From buy, buy to bye-bye
The recession will have a lasting impact on the way people shop
“WANT IT!” screamed the words plastered on the walls, counters and shopping bags in the flagship emporium of Saks, a big American retailer, on Fifth Avenue in New York. The same exhortation was emblazoned in huge letters on a giant red and white ball that revolved slowly in the middle of the main sales floor. Saks’s spring marketing campaign, which came to an end on April 1st, made its brazen appeal to greed in a bid to drum up sales in a dire market. But the exclamation mark in its “Want It!” tagline should perhaps have been a question mark instead.
Asked whether they want more stuff, consumers in rich countries have responded with an emphatic “No”. The breathtaking speed with which retail sales have plummeted in both America and Europe (see chart) has caught retailers and manufacturers by surprise. In response, companies have tried desperately to prop up revenues using a variety of promotions, advertising and other marketing ploys, often to no avail.

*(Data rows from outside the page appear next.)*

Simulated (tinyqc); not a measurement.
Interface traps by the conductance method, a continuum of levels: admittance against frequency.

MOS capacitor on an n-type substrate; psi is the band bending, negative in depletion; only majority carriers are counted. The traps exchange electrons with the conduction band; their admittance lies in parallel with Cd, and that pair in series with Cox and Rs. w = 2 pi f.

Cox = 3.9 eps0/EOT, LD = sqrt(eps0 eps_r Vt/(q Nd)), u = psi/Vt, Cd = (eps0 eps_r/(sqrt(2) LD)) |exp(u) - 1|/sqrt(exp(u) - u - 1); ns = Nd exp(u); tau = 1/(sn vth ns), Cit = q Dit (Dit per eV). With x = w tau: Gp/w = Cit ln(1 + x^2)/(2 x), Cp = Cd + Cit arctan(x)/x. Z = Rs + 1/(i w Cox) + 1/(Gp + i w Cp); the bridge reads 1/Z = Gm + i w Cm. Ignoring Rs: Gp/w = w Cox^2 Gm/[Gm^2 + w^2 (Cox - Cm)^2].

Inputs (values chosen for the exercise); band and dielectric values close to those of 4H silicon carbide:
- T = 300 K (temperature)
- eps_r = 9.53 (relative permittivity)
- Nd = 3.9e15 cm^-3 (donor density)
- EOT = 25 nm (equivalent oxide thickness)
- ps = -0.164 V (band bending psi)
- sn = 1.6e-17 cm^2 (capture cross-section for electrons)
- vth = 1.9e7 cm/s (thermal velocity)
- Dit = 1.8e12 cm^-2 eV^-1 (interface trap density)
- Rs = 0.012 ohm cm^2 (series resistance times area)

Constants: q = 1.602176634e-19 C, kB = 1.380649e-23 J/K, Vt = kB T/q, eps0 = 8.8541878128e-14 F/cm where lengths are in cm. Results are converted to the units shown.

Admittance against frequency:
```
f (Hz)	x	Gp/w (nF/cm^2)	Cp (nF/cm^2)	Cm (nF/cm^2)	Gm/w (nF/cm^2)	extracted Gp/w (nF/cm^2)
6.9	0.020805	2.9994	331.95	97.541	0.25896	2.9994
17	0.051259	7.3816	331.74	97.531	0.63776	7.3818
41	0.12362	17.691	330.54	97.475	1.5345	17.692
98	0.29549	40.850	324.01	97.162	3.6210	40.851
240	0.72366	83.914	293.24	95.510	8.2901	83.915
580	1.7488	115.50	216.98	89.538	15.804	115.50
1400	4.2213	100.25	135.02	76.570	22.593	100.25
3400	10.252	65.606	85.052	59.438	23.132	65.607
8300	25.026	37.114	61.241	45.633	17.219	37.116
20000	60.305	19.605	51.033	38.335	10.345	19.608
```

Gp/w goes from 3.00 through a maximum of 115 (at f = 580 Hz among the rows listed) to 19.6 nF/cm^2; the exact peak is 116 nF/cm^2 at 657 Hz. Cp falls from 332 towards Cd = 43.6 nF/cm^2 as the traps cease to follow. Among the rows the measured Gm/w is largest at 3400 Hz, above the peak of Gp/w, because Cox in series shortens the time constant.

But as they battle with these immediate problems, marketers are also pondering what longer-term changes in consumer behaviour have been triggered by the recession. It is tempting to conclude that, once economies rebound, customers will start spending again as they did before. Yet there are good reasons to think that what promises to be the worst downturn since the Depression will spark profound shifts in shoppers’ psychology.
The biggest changes will take place in America and parts of Europe, where housing and stockmarket bubbles have imploded and unemployment has soared. As well as seeing their incomes fall as employers cut wages and jobs, households have also seen the value of their homes and retirement savings shrink dramatically. Although the threat to wages will fade as growth picks up, the damage done to housing and other assets will linger.